Given a half-decade of economic uncertainty, fear may still be the biggest motivator for retirement saving. The financial crisis inspired people everywhere to save more and hold off on short-term spending. "It shook people out of their complacency and got them thinking, 'I should save more,'" says Ken Hevert, Fidelity's vice president of retirement products. "All age groups—young people, too, are showing a tendency to be more conservative."

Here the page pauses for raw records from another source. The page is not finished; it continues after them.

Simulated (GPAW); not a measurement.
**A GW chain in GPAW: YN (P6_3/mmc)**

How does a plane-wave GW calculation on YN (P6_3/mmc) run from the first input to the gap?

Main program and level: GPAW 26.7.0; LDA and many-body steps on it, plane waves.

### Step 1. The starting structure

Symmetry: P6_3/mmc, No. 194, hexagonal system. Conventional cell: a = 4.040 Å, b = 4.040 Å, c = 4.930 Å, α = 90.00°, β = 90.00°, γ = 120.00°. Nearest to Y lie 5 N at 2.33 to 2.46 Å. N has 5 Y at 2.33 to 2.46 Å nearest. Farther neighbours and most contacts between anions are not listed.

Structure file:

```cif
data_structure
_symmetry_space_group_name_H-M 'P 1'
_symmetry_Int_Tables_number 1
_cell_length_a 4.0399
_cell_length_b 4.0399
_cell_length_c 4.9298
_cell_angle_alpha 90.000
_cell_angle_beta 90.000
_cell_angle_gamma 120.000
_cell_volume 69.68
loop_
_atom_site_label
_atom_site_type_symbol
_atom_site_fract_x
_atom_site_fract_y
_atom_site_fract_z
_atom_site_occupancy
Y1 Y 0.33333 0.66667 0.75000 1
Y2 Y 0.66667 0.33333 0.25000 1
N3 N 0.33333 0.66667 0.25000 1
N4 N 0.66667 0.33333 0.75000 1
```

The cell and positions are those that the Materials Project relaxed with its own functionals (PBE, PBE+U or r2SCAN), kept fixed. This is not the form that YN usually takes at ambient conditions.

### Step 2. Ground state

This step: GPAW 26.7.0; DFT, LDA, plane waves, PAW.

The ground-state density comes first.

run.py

New surveys by two leading financial-services companies show how attitudes toward saving have evolved, and highlight a couple of easy steps that can have a big impact on savings. Fidelity, the largest provider of workplace savings plans and 401(k)s, and HSBC, one of the most global wealth managers, have identified two positive actions investors can take to get far more out of their retirement plans. HSBC says in a new study that people who have clear financial plans save significantly more for retirement, and Fidelity has found that people who open individual plans to supplement their workplace savings end up with much higher overall savings.
People still need to come up with proper asset allocations that are based on individual life stages and requirements, but the two steps suggested by HSBC and Fidelity appear to be things nearly everyone should consider:
Tip 1: Planning for retirement boosts savings dramatically, survey participants say.
Most people start saving for retirement without doing any financial planning, according to HSBC. On average, people have been putting away money for four years before they give it a thought.
It's a lost opportunity because financial planning clearly boosts returns, according to people interviewed for the survey. The "ready, shoot, aim" style of investing in those early years can lead to a costly mistake such as inappropriate investments for a person's life stage. In the United States, people said they saved 49 percent more as a result of planning. In all 25 countries where HSBC conducted its survey, the total was 44 percent.
Apart from helping people make better investing decisions, the planning process gives them positive goals for retirement. HSBC says there is "a cause and effect relationship" between planning and saving more money, and it's not merely a result of people with more money having more resources to create plans.
"There are very clear themes for what participants worry about locally and globally," says Andy Ireland, HSBC Bank USA executive vice president of retail banking and wealth management. "People everywhere have a level of anxiety about not having enough savings to last through their life. Planning helps overcome that." Americans scored above average in one measure. Only 38 percent said they would choose to go on vacation over making retirement contributions, versus 43 percent for the 25-country average.
Either way, the survey found, too many people "would just rather go on vacation and forget about it."
Tip 2: Putting eggs in more than one basket produces far higher returns.
Some might say this is another case of what comes first, the chicken or the nest egg. But a new report from Fidelity shows that people who set up more than one retirement basket tend to end up with a lot more money for retirement. An analysis of almost one million accounts found that people who had more than one account end up with three times the overall savings.
Those with both a Fidelity 401(k) and an Individual Retirement Account (IRA) have combined average balances of $225,600, which is three times higher than the average Fidelity 401(k) balance of $77,300.
Fidelity's Hevert says opening more channels for collecting funds has a positive effect on the amount people save. Each collection point is a way to make savings easier. Even credit cards that contribute a percentage of purchases to your retirement account can be a way to save without having to make the difficult choice of sending a check to a savings account, he says.